At Warriortalk we have been discussing the modern applications of the Submachinegun. Some might scoff at such a thing, citing the wholesale move away from the SMG by the world's armies in favor of the short assault rifle. But in reality, what the SMG was capable of in the 1990s, it is still capable of, and in proper form, it has some serious advantages over the SAR (short assault rifle). Our favorite, based on availability as well as simplicity and ruggedness, is the time honored UZI.
In the realm of the pistol, the SMG is king, and the UZI a strong contender for the crown. The UZI SMG beats the shotgun for anything except a very narrow spectrum. Don't believe me? Shoot a shotgun qual with the UZI and then report back. But before you do, try to shoot an SMG qual with the shotgun.
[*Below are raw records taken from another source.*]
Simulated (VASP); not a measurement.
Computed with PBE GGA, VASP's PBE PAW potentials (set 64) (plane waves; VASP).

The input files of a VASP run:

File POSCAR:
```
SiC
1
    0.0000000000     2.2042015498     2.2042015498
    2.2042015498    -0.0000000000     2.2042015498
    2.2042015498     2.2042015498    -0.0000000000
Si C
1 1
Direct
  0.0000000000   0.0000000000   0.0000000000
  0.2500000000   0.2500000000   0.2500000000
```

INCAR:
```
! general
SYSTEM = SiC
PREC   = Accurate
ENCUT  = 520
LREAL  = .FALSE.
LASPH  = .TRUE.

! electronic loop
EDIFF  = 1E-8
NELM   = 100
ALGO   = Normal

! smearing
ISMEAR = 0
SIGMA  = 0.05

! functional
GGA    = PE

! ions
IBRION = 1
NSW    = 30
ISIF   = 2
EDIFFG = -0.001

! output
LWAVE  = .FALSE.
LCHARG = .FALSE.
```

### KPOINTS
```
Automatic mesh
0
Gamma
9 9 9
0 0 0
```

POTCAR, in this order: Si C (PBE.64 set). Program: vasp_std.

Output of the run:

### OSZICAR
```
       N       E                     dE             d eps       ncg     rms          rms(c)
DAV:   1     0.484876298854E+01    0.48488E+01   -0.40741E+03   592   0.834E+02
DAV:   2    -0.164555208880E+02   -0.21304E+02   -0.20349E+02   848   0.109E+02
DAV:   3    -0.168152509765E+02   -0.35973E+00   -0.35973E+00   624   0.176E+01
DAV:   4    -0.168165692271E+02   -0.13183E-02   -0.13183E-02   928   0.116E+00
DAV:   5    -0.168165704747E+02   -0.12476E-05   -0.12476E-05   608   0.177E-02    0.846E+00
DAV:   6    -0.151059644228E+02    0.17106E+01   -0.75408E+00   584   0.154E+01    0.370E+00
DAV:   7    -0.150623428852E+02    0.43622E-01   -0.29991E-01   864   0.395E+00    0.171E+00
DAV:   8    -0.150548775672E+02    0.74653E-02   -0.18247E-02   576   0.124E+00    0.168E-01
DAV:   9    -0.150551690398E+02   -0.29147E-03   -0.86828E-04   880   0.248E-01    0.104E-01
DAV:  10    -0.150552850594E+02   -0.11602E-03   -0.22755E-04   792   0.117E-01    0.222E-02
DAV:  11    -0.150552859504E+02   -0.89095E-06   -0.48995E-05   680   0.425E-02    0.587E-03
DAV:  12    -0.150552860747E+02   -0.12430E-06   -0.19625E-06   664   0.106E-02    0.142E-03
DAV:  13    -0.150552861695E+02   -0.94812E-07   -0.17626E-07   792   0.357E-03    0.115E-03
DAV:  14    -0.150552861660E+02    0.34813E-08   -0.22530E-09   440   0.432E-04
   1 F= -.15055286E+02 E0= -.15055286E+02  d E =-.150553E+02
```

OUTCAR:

Compared to the pistol used in the proactive application, the UZI wins again. Go find the most difficult pistol qual you can find, and then shoot it with the UZI. Begin finger off trigger but in a contact ready to begin. It will be very simple to meet the times and accuracy standards. It is easier to hit, and hit fast and repeatedly with a weapon like the UZI with multiple points of contact and a cheekweld. That someone can use a pistol well is not the issue. That same person would do better with an UZI. You can prove it to yourself at will if you are honest. One important advantage is that while the UZI SMG is not run like the M4 or exactly like the AK, it is run exactly like a handgun.
The UZI has both a grip safety and a sliding thumb safety under the firing hand thumb. We have found that in administrative mode (carrying slung, or in a bag) he use of the safety is warranted. But once the weapon is in hand, that safety is disengaged and the grip safety is the only safety. Think of it as an XD, and run it like a Glock, allowing your trigger finger to be the real safety.
The magazine release is very similar to the various European Pistols with a heel release. The "speed load" advocates will jump on this as a failing of the system. It is not. The "speed load" concept was a foolish doctrine devised on the playing field to promote the use of the 1911 over the revolver back in the early days of IPSC. Don't fall for it. Very few SMGs or infantry rifles are set up for "speed loading" in the playing field context, yet can be reloaded very quickly.
With the UZI, the L-Shaped magazine clamp has been very popular. One IDF vet reports that every single UZI he ever ran was equipped with these. It allows a very smooth and drama-free "proactive reload" in the same manner as what is taught for a handgun. In short, grab the bottom of the on-board magazine and press the magazine release button. Extract it, turn the wrist slightly, and insert the new magazine. The run the bolt to chamber a new round. This maneuver, like on the Kalashnikov Rifle, serves as both a reload and a malfunction clearance maneuver.
Like the AK-47, FAL and other martial weapons, all of these maneuvers should finish by running the bolt. With the UZI, operation of the bolt is very reminiscent of running the slide on your Glock.
The UZI magazine has many similarities to the Glock magazine (and other similar 9mm handguns). It fits easily in any pouch designed to carry a pistol magazine. In clandestine environments where a low profile is required, one can keep the UZI nearby with an L-Shaped Magazine configuration in place and an extra 25 round magazine on-person. The reload is amazingly similar to the typical handgun reload.
The operator removes the on-board magazine and stows it in the front pocket (or down the shirt, or in a dump pouch, or...). Then he reaches back and accesses a fresh magazine. The UZI magazine should always be carried as the last magazine so the operator knows its location and so it does not interfere with the reload of the hand gun. In this case, we have positioned the 25 round UZI magazine in a Blade-Tech mag pouch for a Glock 17.
The other area that is particular to the SMG is transitions to secondary weapons. While it can and has been done with handgun to handgun, we see more of this with shoulder gun to handgun.
With the UZI, we like to add a VFG. In this case we are using an old Israeli VFG we had in our "used pile" while we wait for the Crimson Trace Light/Laser VFG. The Handguard rail is one of the excellent units we sell from Barrelxchange. The VFG can be used to guide and control the UZI out of position if you have not had time to deploy a sling, or prefer to work without one.
Move the UZI offline as you grab the pistol, and then carry on as usual.
For the private citizen seeking a PDW that can truly go everywhere he or she goes, that can be wielded by strong man, stay at home moms, or kids, and that does not have the muzzle blast or penetration/reach characteristics of the short assault rifle, the SMG in UZI form may be the best answer. It served urban SWAT units for many years and it may be seeing a rebirth as the best answer for a private citizen's PDW.